She was also worried about the strong personalities she’d have to deal with in aerospace. “I was always scared something bad would happen and these private equity guys would just kill the industry,” she says. “You really have to want to deal with that type of clientele,” she says—referring to the billionaires who currently dominate the landscape of rockets and spaceflight.
However, Dr. Pasterski still had to decide what to pursue as a career. She noticed that people she admired thought physics was interesting. “Sometimes you go into a field not just because you think it’s cool, but because the people you think are cool think it’s cool,” she said with a smile. She pursued her PhD at Harvard and joined Perimeter in 2021 after a postdoctoral fellowship at Princeton University.
The Perimeter Institute is different from many other organizations. It’s not a university or a government-run lab (which would have its own rules and regulations). Instead, it’s an independent nonprofit that focuses on research, training, and outreach for theoretical physics.
“At some universities, they’ll have really awesome string theory groups, but you would really not be the priority,” she says. “Especially when there are so many other practically relevant fields you could have—like connections to industry. People want to understand the fundamental laws of nature, but it’s not a priority.”
“At the Perimeter Institute, it’s all about theoretical physics,” she says. “You’re basically at a place where they care about the whole—the workflow, and then also interfacing with the public, and training.”
It has helped Dr. Pasterski expand the way she thinks about the universe and the questions she’s asking about celestial holography.
Practical Effects of the Celestial Holography Initiative
To Dr. Pasterski, the value of the Celestial Holography Initiative isn’t just in the physics. It’s about bringing disparate disciplines together. “That’s sometimes undervalued in our field because you always just want to do something new,” she said. “And then the problem with doing something new is that nobody understands you. You’re going to go down this rabbit hole, where only the people in your narrow framework understand the language you’re using to describe that physics.”

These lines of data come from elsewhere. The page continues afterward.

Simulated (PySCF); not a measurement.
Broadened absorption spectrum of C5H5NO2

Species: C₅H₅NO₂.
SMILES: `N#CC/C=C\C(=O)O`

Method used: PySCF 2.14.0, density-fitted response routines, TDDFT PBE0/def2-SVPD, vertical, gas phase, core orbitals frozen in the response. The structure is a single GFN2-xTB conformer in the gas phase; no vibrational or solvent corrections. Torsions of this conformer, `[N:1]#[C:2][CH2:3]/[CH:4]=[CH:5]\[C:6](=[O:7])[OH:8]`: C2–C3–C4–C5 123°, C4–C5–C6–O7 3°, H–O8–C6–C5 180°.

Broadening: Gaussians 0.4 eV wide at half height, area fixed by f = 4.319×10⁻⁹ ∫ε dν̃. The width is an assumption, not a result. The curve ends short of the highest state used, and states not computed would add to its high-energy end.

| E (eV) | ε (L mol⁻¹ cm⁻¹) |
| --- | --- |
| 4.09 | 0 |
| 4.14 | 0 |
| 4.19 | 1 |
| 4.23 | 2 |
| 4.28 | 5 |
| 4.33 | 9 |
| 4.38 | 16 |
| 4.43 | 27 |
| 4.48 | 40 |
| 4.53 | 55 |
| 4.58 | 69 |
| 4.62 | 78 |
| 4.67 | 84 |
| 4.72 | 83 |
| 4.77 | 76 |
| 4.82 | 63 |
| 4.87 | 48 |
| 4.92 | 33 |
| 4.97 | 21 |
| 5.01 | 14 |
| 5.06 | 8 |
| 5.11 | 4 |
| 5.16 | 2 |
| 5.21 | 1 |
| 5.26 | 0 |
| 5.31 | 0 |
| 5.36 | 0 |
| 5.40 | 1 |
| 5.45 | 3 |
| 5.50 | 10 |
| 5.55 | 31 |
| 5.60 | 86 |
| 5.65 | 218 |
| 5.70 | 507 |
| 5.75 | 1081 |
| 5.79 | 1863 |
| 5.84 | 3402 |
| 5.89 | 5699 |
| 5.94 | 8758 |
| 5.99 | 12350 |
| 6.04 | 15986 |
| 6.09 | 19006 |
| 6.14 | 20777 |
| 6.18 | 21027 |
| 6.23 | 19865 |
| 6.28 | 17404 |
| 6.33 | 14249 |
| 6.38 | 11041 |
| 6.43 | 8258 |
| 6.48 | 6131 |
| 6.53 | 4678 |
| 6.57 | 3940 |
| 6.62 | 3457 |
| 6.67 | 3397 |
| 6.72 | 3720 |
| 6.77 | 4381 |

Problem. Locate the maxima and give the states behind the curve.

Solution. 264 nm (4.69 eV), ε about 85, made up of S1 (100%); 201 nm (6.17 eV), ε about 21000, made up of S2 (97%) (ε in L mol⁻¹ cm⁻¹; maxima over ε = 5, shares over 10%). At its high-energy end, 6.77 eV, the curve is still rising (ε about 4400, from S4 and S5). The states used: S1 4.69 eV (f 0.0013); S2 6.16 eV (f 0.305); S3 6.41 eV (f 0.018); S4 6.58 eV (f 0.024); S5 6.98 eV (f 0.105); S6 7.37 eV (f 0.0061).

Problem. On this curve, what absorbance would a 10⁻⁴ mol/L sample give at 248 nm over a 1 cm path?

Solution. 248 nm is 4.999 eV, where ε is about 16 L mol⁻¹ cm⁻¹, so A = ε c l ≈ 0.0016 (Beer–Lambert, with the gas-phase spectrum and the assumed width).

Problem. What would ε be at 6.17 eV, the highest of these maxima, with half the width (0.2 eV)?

This gets at the beauty of the Celestial Holography Initiative at Perimeter, as well as the Simons Collaboration on Celestial Holography (a larger, more recent, international collaboration, of which Dr. Pasterski is the deputy director). The initiative allows people across different theoretical disciplines (from string theory to quantum gravity to mathematical physics) to communicate and collaborate. “You have a bunch of people who are seeing the same symmetry from different perspectives, joining forces. It’s a really natural collaboration but also super awesome because we aren’t trained in the same background,” she says.
That’s the key for Dr. Pasterski. “It gets complicated quickly trying to actually explain the physics,” she admits. “What I am into is this connection of different fields because I think that whenever you do math, that’s really what we do.”